He talks to STORM about the business of education.

How well equipped is education to cope with global changes?

NITISH JAIN: I think today’s education is doing a lousy job when we look at change because they haven’t changed themselves. There are several ways to learn. What is practiced today is learning by listening most of the time. I consider this model of education — ‘sage on a stage’ —out of date.

Maybe a big company in the US will disrupt the education process. We can in some way already see disruption through moocs (massive open online courses). This year we have 20 million moocs subscribers. Last year we had 12 million, and the year before six million. I think in another three years it will be 50 million. So this itself is like a tsunami coming at you. Who’s prepared for it? Are universities prepared for it? Are they doing anything to defend what they do today? I would say some are. But most are not.

When technology comes, it is so fast it can change the way we behave. In education, it will happen so fast and those who are ready and prepared will take advantage of it, and those who are waiting for somebody else to do it will be too late because it is not easy to change, it takes time.

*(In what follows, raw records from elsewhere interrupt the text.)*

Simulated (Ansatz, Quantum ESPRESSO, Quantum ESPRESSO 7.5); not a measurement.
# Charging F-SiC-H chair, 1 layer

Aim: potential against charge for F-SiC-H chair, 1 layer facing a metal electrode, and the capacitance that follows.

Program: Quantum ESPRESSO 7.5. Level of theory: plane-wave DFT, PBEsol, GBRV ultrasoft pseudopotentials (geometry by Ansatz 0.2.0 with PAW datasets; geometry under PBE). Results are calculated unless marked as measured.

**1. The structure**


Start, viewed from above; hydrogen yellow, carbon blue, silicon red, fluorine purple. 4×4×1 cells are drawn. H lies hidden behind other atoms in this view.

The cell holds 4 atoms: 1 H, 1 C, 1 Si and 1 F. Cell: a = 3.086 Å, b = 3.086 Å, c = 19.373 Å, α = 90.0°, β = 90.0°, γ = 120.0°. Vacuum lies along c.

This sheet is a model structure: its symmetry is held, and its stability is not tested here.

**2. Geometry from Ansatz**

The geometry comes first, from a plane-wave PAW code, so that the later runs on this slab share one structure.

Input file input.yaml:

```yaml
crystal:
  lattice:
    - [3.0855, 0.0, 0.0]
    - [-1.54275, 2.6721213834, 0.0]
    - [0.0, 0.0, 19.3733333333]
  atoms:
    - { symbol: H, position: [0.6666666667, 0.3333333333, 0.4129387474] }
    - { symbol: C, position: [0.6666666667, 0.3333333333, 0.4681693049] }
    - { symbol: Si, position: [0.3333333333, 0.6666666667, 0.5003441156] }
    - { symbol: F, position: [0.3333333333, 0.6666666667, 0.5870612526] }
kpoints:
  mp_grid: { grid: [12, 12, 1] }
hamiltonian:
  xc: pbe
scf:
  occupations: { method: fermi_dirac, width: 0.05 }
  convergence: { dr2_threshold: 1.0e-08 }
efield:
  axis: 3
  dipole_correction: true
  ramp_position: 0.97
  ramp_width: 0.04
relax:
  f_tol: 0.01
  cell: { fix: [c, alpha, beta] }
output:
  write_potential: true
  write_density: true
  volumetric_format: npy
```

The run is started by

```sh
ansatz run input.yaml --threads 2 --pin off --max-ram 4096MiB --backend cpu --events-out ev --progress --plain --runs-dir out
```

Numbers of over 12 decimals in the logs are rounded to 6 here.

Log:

Isn’t education steeped in institution, tradition and protectionist policies so that it reacts more slowly to change?

NITISH: Education is set in tradition, and that’s the problem. But current education systems may die if a new one gets born. There is nothing stopping someone else from creating a whole new university that is much more relevant and effective. The old ones will remain old and traditional, and will not be able to compete. Think of Kodak film. Kodak remained a filmmaker while others came up with digital technology, so it went bankrupt. So just because it is a big famous Kodak, much like the other famous universities that we know today, new technology can come. If the old ones fail to jump in they will die. As a consumer, you will choose relevance over tradition, if you believe that relevance is strong enough to actually deliver.

When there’s a tidal wave it spares nobody. Let’s look at outsourcing as a phenomenon. Countries are very against outsourcing; going to a cheaper country. They try protection schemes. Can they stop it? No they can’t. Because water find its own level. If one country is being stupid about it, you’ll just go to another country and study. And I don’t think at the end of it, protectionist policies work on any sphere and certainly not in education. They may delay the process a little bit but they can’t stop it.

My customer is a graduate who wants to join a big company. But if the company needs a different sort of person, then I as an education provider have to change what I’m offering. I don’t have much of a choice because if my students don’t get jobs, I’ll be out of business. So we have no choice but to change and to deliver the sort of graduate that companies want to hire.